ICF_CBET is a simulation primarily written in C++ with a Python plotting post-processor. The simulation models the phenomenon of "cross beam energy transfer" (CBET) and is based upon the work of Russ Follett (DOI: 10.1103/PhysRevE.98.043202), and the more basic algorithm used here is derived from a previous simulation written in Yorick by Professor Adam Sefkow (University of Rochester). CBET occurs as a consequence of the ion-acoustic waves created by the beat frequency of overlapping laser beams. These waves mediate an energy transfer between the waves, which has significant consequences for research into inertial confinement fusion, as uniform energy deposition across the target is essential. This simulation is an in-production attempt to model this phenomenon in its simplest case, a two beam crossing modeled in two dimensions. Note that this was developed in a Linux environment, and therefore the library dependencies are configured for a standard Linux file organization.

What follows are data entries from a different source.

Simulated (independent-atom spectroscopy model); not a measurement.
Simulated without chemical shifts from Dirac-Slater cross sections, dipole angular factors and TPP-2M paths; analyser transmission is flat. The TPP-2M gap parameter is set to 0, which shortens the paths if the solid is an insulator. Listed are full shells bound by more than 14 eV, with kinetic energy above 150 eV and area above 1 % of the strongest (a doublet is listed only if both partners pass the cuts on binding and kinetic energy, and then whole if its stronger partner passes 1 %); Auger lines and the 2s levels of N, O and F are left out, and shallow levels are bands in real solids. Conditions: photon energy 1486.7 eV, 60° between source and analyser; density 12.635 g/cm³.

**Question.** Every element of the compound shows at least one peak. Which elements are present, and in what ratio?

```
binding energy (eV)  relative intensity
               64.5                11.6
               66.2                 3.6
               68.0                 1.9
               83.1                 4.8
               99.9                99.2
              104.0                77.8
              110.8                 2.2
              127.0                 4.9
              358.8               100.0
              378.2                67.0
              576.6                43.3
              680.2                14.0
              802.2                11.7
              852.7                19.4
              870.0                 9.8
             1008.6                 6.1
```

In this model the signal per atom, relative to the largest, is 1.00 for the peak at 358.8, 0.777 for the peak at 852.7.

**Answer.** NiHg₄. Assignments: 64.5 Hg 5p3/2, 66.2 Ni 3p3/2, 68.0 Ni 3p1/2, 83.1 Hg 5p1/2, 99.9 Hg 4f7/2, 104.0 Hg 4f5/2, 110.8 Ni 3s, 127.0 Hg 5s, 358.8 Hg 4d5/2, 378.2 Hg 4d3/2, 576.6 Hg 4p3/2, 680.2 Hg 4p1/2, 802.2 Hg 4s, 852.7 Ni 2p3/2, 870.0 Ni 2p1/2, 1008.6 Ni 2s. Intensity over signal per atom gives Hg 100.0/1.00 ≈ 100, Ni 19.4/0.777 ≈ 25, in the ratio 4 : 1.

The following packages are required to run the simulation and use the post-processor:

• C++11 along with g++
• Python 3 (along with the following packages)
  • Tkinter
  • Matplotlib
  • Numpy
• HDF5
  • h5c++ (found in the hdf5-helpers package)
• OpenMP\n To install these dependencies automatically (on an Ubuntu based distribution), run:

sudo make install

Alternatively, these packages can be installed separately on any other Linux based distribution.

To build the simulation, run make in the top directory. The object files and dependency files are stored in the Bin folder at compile time. Run the simulation with ./implSim. The results of the simulation is stored in output/implSim.hdf in the HDF5 format. The file I/O is handled by lib/h5/hdf5writer.cpp. All other source files are found in the src directory, with headers in the include directory. Various settings for the simulation execution can be found labeled in include/simConst.hpp. These allow to configure for print output, set a maximum number of iterations for the CBET calculation, set the number of threads for OMP vectorization, and determine if the python plotting script should be automatically run upon completion. If the Python script is used, the primary output plots will be shown upon simulation completion. After that window is closed, a separate window will appear that will allow for plotting specific quantities saved in HDF5. If any of the header files are changed, the command make reset is necessary to recompile the dependency files. This will delete all .o and .d files in the Bin directory and rerun make. To delete all .o and .d files without the recompilation, run make clean.

Note that this software is incomplete, and thus should not be used for any results-dependent work. The field amplitudes at intensities > 1e16 W/cm² in the pump beam are far larger than reasonable. Similarly, when the beam radius <= 2e-5 cm, the ray tracer contained in the files src/RayLaunch.cpp and src/Launch_Ray_XZ.cpp does not properly record all ray intersections, leaving large portions of beams unchanged even at high intensities.